Tuesday, May 26, 2020

What did Donald Trump do today?

He attacked American democracy because he might not win the next election.

As his re-election chances get grimmer, Trump has been returning to the 2016 playbook of attacking any election he might lose. Today he doubled down on the practice of states making it easier for citizens to use mail-in absentee ballots. 

In two tweets this morning, Trump told a number of lies in quick succession about what the state of California is planning to do, but the takeaway was that 2020 will be a "Rigged Election" because Americans can vote this way. (Trump himself has voted by mail since taking office, and was impeached for trying to get a foreign country to interfere in the 2020 election.)

The amount of misinformation—and the damage that it could do to the legitimacy of the election—was so great that Twitter took the unprecedented step of attaching a fact-checking warning to the tweets. 

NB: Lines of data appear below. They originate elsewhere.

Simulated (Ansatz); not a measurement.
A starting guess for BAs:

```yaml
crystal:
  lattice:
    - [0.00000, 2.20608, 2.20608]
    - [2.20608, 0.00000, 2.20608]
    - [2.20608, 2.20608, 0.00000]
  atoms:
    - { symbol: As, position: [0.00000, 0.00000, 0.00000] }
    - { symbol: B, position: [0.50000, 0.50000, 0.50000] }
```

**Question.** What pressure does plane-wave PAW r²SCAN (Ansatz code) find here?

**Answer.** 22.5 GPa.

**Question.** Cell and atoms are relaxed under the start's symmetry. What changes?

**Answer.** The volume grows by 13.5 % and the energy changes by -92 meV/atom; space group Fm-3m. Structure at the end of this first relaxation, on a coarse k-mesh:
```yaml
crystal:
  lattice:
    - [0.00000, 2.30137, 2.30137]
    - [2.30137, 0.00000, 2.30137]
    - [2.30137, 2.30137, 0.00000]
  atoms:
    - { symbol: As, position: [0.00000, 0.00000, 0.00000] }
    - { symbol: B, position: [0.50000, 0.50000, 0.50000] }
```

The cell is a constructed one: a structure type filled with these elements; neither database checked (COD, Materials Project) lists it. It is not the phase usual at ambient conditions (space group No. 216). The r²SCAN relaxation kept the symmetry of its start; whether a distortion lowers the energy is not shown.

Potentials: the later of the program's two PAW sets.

Clicking on that link led to a quick summary of some of the basic facts about mail-in voting that Trump lied about.


The warning was a dramatic step for Twitter's management, which has agonized over how to handle posts from Trump that routinely violate their rules about personal attacks, spreading misinformation, and promoting hate speech. Just this week, Trump has been tweeting conspiracy theories about the 2001 death of Lori Klausutis, baselessly accusing a former GOP congressman of her murder. Her grieving husband begged Twitter to delete those posts, writing that Trump had "taken the memory of my dead wife and perverted it for perceived political gain."

Trump responded by complaining that Twitter was "completely stifling FREE SPEECH, and I, as President, will not allow it to happen!" 

Trump doesn't actually have any power over Twitter, which is a private company. All social media platforms enforce rules about what people can post. 

Why does this matter?

  • Saying that any election the leader doesn't win was "rigged" is what dictators do.
  • Threatening private companies with government punishment because they exercised their own free speech rights is un-American.
  • It's not a sign of good mental health when the most paid-attention-to man in the world thinks shadowy forces are trying to silence him.
  • It's bad if presidents don't know or don't care what the limits on their authority are.